Will you need a 3- or 4-season tent? While it may be obvious that a 4-season tent for winter mountaineering is built to handle heavy snow loads and extreme winds, it might be less intuitive that the ideal summer backpacking tent for someone in Arizona will look a bit different than the one for someone in Alaska or even Maine. As a rule, a tent with more mesh will keep you more comfortable in warm weather than one with less mesh, and some ultralight designs are optimized exclusively for summer weather.
Two doors or one? How big is the vestibule? Are there one or two vestibules? How easy is set up? Is it freestanding? These, along with your need for internal storage, guy points, available accessories and more should be considered in finding the right tent.
The Triangle of Weight, Durability & Space
All roads on the path to the right tent lead here. In fact, it’s so hard to discuss one without the other that we’re just going to discuss them as one. Essentially, the more durability and space you want, the more your tent will weigh. Higher denier fabrics, tougher waterproof coatings and burlier components and construction techniques all result in a tent that is much tougher—and heavier. And of course, more space equals more fabric which, in turn, equals more weight.
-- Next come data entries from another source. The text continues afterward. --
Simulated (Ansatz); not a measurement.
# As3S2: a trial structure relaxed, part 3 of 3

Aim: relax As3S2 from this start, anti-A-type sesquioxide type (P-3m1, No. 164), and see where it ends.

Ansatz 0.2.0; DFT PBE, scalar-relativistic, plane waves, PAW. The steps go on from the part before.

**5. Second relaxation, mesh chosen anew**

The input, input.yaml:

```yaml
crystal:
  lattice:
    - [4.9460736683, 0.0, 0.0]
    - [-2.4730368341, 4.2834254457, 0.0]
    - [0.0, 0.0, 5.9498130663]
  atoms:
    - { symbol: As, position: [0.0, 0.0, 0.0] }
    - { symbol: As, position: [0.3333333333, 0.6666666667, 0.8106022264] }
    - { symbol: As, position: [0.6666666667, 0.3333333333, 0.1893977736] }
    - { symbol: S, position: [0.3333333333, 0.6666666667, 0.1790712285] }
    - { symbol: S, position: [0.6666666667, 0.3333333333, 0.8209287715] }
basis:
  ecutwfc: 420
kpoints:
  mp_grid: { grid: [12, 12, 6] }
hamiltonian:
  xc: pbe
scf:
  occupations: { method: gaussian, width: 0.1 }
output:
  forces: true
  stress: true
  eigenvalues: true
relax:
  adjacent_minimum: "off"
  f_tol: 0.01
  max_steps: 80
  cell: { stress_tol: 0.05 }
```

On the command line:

Conversely, if you want the lightest backpacking tent possible, be prepared to sacrifice some space. You’ll also get the most out of it by not expecting it to stand up to the same abuse as a tent that weighs two pounds more. Understanding this triangle is essential to not only finding the right tent but having realistic expectations of it in the field.
Staying Warm & Dry in a Tent
Aside from a cool alpine lake on a hot summer day, water has always been a bit of an enemy when it comes to staying comfortable in the backcountry. This is certainly true when it comes to the inside of your tent. Condensation, wet gear and even the vapor we exhale through the night can dramatically affect your tent environment. Fortunately, there are some key rules to follow that will keep moisture at bay and your comfort level high.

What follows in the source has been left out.